Adversarial ML

The existence of adversarial examples for neural networks has been first observed in the context of image classification [Szegedy et al., 2014]. There are many great review papers on adversarial attacks and corresponding defenses. For example, the following publications are open access: [Ren et al., 2020; Khamaiseh et al., 2022; Meyers et al., 2023; Liu et al., 2024].

Adversarial attacks

We consider image classification as a prototypical problem for the occurrence of adversarial inputs. Given a dataset \(\{(\boldsymbol{x}_i, y_i)\}_{i=1}^N\) of images \(\boldsymbol{x}_i\) and labels \(y_i\). The weights \(\boldsymbol{\theta}\) of a neural network \(\mathcal{M}_{\boldsymbol{\theta}}(\boldsymbol{x})\) can be found by minimizing a loss function:

\[\hat{\boldsymbol{\theta}} = \operatorname*{arg\,min}_{\boldsymbol{\theta}} \frac{1}{N} \sum_{i=1}^N L(\mathcal{M}_{\boldsymbol{\theta}}(\boldsymbol{x}_i), y_i).\]
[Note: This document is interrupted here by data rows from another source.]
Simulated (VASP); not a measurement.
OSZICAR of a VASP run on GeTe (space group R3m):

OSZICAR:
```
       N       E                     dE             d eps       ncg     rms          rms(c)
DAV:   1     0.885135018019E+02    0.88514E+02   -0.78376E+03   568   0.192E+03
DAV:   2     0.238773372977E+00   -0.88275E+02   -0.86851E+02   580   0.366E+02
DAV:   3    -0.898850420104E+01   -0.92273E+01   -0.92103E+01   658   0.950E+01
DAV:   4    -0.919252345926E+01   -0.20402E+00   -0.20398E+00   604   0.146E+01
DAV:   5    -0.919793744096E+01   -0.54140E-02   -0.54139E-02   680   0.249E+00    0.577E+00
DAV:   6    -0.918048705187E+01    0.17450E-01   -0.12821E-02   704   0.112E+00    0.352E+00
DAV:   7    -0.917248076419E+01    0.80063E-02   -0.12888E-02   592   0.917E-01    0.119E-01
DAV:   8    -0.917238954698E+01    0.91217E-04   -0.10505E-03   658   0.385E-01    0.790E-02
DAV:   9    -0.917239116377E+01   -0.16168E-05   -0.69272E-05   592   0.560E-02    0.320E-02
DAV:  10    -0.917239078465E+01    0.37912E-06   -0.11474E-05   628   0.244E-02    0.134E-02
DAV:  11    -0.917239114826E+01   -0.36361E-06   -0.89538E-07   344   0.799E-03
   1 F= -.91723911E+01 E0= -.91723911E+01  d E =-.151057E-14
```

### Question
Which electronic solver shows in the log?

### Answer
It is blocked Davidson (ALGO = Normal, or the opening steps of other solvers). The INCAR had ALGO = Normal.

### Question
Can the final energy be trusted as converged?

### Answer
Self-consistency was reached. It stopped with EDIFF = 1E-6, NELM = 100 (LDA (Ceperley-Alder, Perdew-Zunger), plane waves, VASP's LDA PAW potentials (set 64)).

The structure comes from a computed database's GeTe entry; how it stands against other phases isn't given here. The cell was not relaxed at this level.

Here, \(L(\mathcal{M}_{\boldsymbol{\theta}}(\boldsymbol{x}), y)\) is the contribution of a single data point \((\boldsymbol{x}, y)\).

Given a trained classifier, one can try to (imperceptibly) perturb an input \(\boldsymbol{x}\) such the altered image \(\tilde{\boldsymbol{x}} \in \mathcal{B}_p(\boldsymbol{x}, \epsilon)\) is misclassified. A small \(\ell_p\)-ball \(\mathcal{B}_p(\boldsymbol{x}, \epsilon) = \{\boldsymbol{x}^\star \colon \lVert \boldsymbol{x}^\star -\boldsymbol{x} \rVert_p \leq \epsilon\}\) with radius \(\epsilon > 0\) is often used to constrain the image modification. This adversarial attack can be formulated as the constrained optimization problem of maximizing the loss:

\[\tilde{\boldsymbol{x}} = \operatorname*{arg\,max}_{\boldsymbol{x}^\star \in \mathcal{B}_p(\boldsymbol{x}, \epsilon)} L(\mathcal{M}_{\boldsymbol{\theta}}(\boldsymbol{x}^\star), y).\]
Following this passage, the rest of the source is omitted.